Global ocean circulation and atmospheric circulation
The global climate system is also regulated by the energy balance in the oceans and the atmosphere. Global ocean circulation and atmospheric circulation are driven by forces that strive to even out differences in temperature between high and low latitudes. Heat exchange between ocean and atmosphere is an important factor in regional climate patterns. Conditions that influence this balance – such as changes in air and sea temperatures, or cloud and sea ice cover – will thus influence how the climate evolves. On a geological time scale, changes in the shape and location of continents can have strong effects on circulation and heat balance and thus also on global climate. However, given that the continents have been in approximately the same place for the past 500 000 years, this is not a factor of any importance for ongoing climate change.

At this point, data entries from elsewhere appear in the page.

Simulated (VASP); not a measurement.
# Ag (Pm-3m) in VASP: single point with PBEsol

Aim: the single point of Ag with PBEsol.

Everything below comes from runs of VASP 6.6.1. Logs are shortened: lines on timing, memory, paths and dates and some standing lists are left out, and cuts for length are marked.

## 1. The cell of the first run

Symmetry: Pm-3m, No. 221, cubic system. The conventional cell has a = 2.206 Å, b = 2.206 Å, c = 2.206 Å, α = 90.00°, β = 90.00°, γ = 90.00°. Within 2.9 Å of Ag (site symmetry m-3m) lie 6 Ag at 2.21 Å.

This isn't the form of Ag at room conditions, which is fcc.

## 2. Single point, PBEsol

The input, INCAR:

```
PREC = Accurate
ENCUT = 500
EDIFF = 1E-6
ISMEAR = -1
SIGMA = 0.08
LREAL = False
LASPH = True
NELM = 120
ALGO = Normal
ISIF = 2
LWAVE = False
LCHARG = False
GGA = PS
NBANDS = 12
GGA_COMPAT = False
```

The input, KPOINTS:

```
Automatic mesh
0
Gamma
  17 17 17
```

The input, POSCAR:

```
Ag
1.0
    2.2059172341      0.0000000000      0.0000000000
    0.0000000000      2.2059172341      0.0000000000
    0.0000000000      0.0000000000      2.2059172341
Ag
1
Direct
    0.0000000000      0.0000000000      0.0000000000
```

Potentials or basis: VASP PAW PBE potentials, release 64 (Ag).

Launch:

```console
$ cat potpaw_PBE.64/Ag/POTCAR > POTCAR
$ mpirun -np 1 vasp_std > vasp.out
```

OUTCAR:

On geological time scales, the concentrations of greenhouse gases – especially CO2 – change through natural processes. Volcanos emit CO2 to the atmosphere. This release is balanced by processes that capture CO2 in the seabed, and it can be demonstrated in several ways that the increase in atmospheric CO2 levels since the industrial revolution has been caused by human activities.
Processes at the poles
Distinctly polar processes in both north and south, on land (snow, glaciers, and permafrost) and at sea (sea ice, ocean circulation, bottom water formation) ), play a crucial role in the global climate system, acting through complex interactions and feedback mechanisms.
Sea ice is an important factor in maintaining radiative balance in the global climate system through the albedo effect?.
Snow-covered sea ice reflects about 80% of incoming solar radiation, in contrast to open seas, which absorb more than 90% of incoming solar radiation and reflect only 10% back to the atmosphere. Because of this, changes in the proportion of sea ice and open water have a strong impact on the climate in this region. Record low amounts of sea ice are now being observed repeatedly in Arctic, whereas the extent of sea ice around Antarctica is relatively stable or increasing slightly. Studies suggest that the changes in ice cover in the north over the past decades have contributed to warmer temperatures in the Arctic through much of the year. They also suggest that most of the recent temperature increase in the Arctic can be attributed to reduced sea ice coverage, which in turn influences the formation of sea ice. A study from 2010 concluded that the changes in Arctic sea ice extent in the past few years have had less impact on temperature trends outside the region, that is south of 60°N
Effects of meltwater ponds on sea ice albedo
Research and monitoring done by the Norwegian Polar Institute help improve our understanding of the role of ice in radiation balance. One important field of study is the effect of meltwater ponds on sea ice albedo.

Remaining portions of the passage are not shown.